HC Deb 23 March 1885 vol 296 cc219-20

asked the Chief Secretary to the Lord Lieutenant of Ireland, Whether District Inspector Davis, R.I.O. Castleisland, swore, at the inquest on the body of Denis Murphy, that from the first he did not believe the case was one of outrage, but that the shot had been fired from a constable's rifle; and, if so, why he reported the case to the county inspector as being one of outrage, why he made an affidavit to procure the arrest of innocent men, and why he caused the remand of those men in custody; whether both the constables concerned persisted for some time in denying that they had been in Murphy's house that night; whether the notes of evidence at the coroner's inquest will be laid upon the Table; whether his attention has been called to the remarks of the Lord Chief Baron, at Tralee, on the 13th inst., in his charge to the Grand Jury of Kerry, who declared that, apart from the question whether Murphy was wounded by accident, there could be no doubt that a very grave crime against the administration of justice had been committed; that there is nothing more calculated to shake confidence in the administration of justice than that members of the Constabulary force should lend themselves to what had been done in that melancholy case; and that he regretted, and deemed it unfortunate, that no bill had been presented to the Grand Jury in reference to the matter, so that the most searching investigation should be given to what appeared to him to be the very grievous misdemeanor of endeavouring to defeat, delay, or impede the administration of justice; why the Crown did not present to the Kerry Grand Jury a bill in respect of this offence; and, what will now be done in the ease?

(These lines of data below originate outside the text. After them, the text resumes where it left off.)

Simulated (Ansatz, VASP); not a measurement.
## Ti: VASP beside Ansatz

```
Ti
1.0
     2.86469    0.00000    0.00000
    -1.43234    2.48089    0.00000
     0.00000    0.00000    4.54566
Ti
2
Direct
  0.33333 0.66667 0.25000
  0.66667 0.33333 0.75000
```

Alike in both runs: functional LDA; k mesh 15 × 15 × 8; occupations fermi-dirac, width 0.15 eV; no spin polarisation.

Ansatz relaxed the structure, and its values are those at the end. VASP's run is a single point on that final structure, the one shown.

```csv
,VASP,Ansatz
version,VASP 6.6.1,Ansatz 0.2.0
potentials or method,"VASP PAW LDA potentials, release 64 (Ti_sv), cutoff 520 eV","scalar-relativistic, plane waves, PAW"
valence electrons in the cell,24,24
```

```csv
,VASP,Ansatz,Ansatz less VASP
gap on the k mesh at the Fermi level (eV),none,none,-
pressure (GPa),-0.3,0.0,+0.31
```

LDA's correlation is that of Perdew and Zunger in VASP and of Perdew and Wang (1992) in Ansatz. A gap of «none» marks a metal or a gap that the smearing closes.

District Inspector Davis did not swear at the inquest that, from the first, he did not believe the case was one of outrage. He stated that the surroundings did not strike him as being those of a genuine outrage. From the report of the constables, which was positive and unequivocal, he, in the discharge of his duty, reported to the County Inspector the case as communicated to him. He afterwards, from personal examination, satisfied himself that the case was not one of outrage. He did not make an affidavit to procure an arrest, nor did he cause any remand. The arrest was made by constables in his absence, and the remand was on their information. The constables did, for some time, persist in denying that they had been in Murphy's house, and this was one of the reasons for their dismissal. There is no objection to lay upon the Table the notes of the evidence at the inquest. The Lord Chief Baron did express himself to the effect stated. The charge of manslaughter was only dismissed on the 10th of March, and there was not then time to present a further charge to the Grand Jury at Tralee. A prosecution of another kind will now be instituted.